In case $(\Rightarrow)$, we may start by introducing the quotient and the remainder $k = ap^s + b~(0 \le b < p^s)$ and calculate similar expansion as before.

Answer 1

Suppose that $p$ divides $q^n-1$. Let $t=q^n$. We have that $p \mid (t-1)$, and we want to show that $\nu_p (t^k-1) = \nu_p (t-1) + \nu_p (k)$. We may assume that $k$ is prime, as the statement follows from this case by induction on the number of prime factors.

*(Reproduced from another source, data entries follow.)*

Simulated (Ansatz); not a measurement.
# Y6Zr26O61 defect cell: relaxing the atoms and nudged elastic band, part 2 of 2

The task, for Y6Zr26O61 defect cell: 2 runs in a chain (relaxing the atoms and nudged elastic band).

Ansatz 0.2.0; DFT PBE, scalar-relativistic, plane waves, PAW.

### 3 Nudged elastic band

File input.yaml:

What we need to check is that $\nu_p (\frac{t^k-1}{t-1}) = \delta_{k,p}$. This is straightforward when $k=2$ ($t+1$ cannot have an odd factor in common with $t-1$), so we will further assume that $k$ is an odd prime.

We compute the quantity $\frac{t^k-1}{t-1}=t^{k-1} + \cdots + 1$ modulo $p^2$. Since $p$ divides $t^{\frac{j-1}{2}}-1$ for all odd $j$, we have $(t^{\frac{j-1}{2}}-1)^2 \equiv 0 \pmod{p^2}$, or $t^{j-1} + 1 \equiv 2t^{\frac{j-1}{2}} \pmod{p^2}$.

We have $t^{k-1} + \cdots + 1 = (t^{k-1} + 1) + t(t^{k-3} + 1) + \cdots + t^{\frac{k-3}{2}} (t^2+1) + t^{\frac{k-1}{2}}$. By the above formula, taken modulo $p^2$ this is $2t^{\frac{k-1}{2}} + 2t \cdot t^{\frac{k-3}{2}} + \cdots + 2t^{\frac{k-3}{2}} \cdot t + t^{\frac{k-1}{2}} = kt^{\frac{k-1}{2}}$.

Since $(t,p)=1$, this last fact tells us exactly what we want.

I believe that we can use a similar proof to show that, if $4$ divides $q^n-1$, then $\nu_2 (q^{kn}-1) = \nu_2 (q^n-1) + \nu_2 (k)$. This reflects the fact that the $p$-adic exponential converges on $p\mathbb{Z}_p$ for $p\neq 2$, but the $2$-adic exponential only converges on $4\mathbb{Z}_2$.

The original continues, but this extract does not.